Hi -
> I would have thought the parallel overhead of a 'cobegin' would have
> been much less than that in a 'forall' loop
I'm not certain about what is happening in your specific case,
but here are some guesses:
* the forall approach might be more cache-friendly
because modern systems share cache among cores
as compared to the cobegin which is using different data
in each task.
* the forall by default will try to detect if there is already
enough tasks running to keep the system busy. You can
pass `dataParIgnoreRunningTasks=true` to your program
to change this behavior to experiment with it. As a result,
in a larger program, the `forall`s might have really low
parallel overhead. In contrast, the cobegin will always
create tasks, which can be bad for overhead when these
are small.
* the forall lets you use 6 cores but the cobegin only 2
* as far as the Chapel language is concerned, the forall
indicates to the compiler that the body of the loop
is order independent. This can aid in vectorization - but
it should not matter with the C backend today and
having good vectorization in this case is something I'm
looking at improving with `--llvm` soon.
Best,
-michael
Given an LAPACK-like linear algebra routine to apply a planar rotation to
two vectors
proc rot(r : complex, ref acj : [?aciD] Real, ref aci : [?acjD] Real)
{
for (ai, aj) in zip(aci, acj) do
{
const w = r * (ai, aj):complex;
(ai, aj) = (w.re, w.im);
}
}
I am computing an SVD. Any vector size more than 2000 with my algorithm
is probably suspect. That is cool because I do not need to go above 1000
for the types of problem I am attacking. Within the algorithm, there are
two independent tasks operating on two independend matrices 'v' and 'a'
rot(tv, v[i..j, k - 1], v[i..j, k])
and
rot(ta, a[m..n, k - 1], a[m..n, k])
which are the major numerical computations in the workload, a QR iteration.
Neither of these two computations depend on the other.
Note that the computations being done with 'rot'
a) use vectors which have stride > 1 as they work on rows of a matrix
with column major ordering, and
b) have vectors from size 6 to 1600 for the problems at hand, which are
largely test cases with well known solutions.
So, using Chapel code like
cobegin
{
rot(tv, v[i..j, k - 1], v[i..j, k]);
rot(ta, a[m..n, k - 1], a[m..n, k]);
}
seemed like a reasonable idea to maybe halve the computation time.

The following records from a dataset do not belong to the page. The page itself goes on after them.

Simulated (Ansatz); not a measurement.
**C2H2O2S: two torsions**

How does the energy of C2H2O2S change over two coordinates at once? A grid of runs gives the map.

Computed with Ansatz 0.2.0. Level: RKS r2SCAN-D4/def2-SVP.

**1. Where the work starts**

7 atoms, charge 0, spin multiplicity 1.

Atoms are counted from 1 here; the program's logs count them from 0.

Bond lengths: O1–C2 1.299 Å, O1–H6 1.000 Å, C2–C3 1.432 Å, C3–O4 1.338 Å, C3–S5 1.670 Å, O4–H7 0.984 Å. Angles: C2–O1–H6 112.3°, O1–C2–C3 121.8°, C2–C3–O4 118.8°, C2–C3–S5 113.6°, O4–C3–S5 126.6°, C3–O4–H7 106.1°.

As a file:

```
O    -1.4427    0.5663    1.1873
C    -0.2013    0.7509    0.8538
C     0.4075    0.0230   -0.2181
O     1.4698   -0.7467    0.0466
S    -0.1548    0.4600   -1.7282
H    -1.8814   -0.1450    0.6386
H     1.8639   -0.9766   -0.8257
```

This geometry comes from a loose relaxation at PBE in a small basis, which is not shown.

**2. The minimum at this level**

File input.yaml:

if the 2 'tasks' could run independently of each other.
I only have 6 cores to exploit at this development stage. It normally
gives me a good indication of what will or not work in parallel.
I left the 'for' loop in 'rot' alone because I did not want to have it
trying to run in parallel and confusing the scheduler. I thought halving
the run-time was more than a good performance gain.
But it is slower than serial C for a vector size of 1600.
So, let's throw out the cobegin, run these two calls to 'rot' one after
another but let the routine 'rot' run its loop as a forall in parallel.
And it is twice as fast as serial C for the same vector size.
Nice!
On just 6 cores, with a vector length of 1600, the implementation of SVD
running in parallel is twice the speed of a serial C implementation with
very little work. And the algorithm is still very obvious and readable.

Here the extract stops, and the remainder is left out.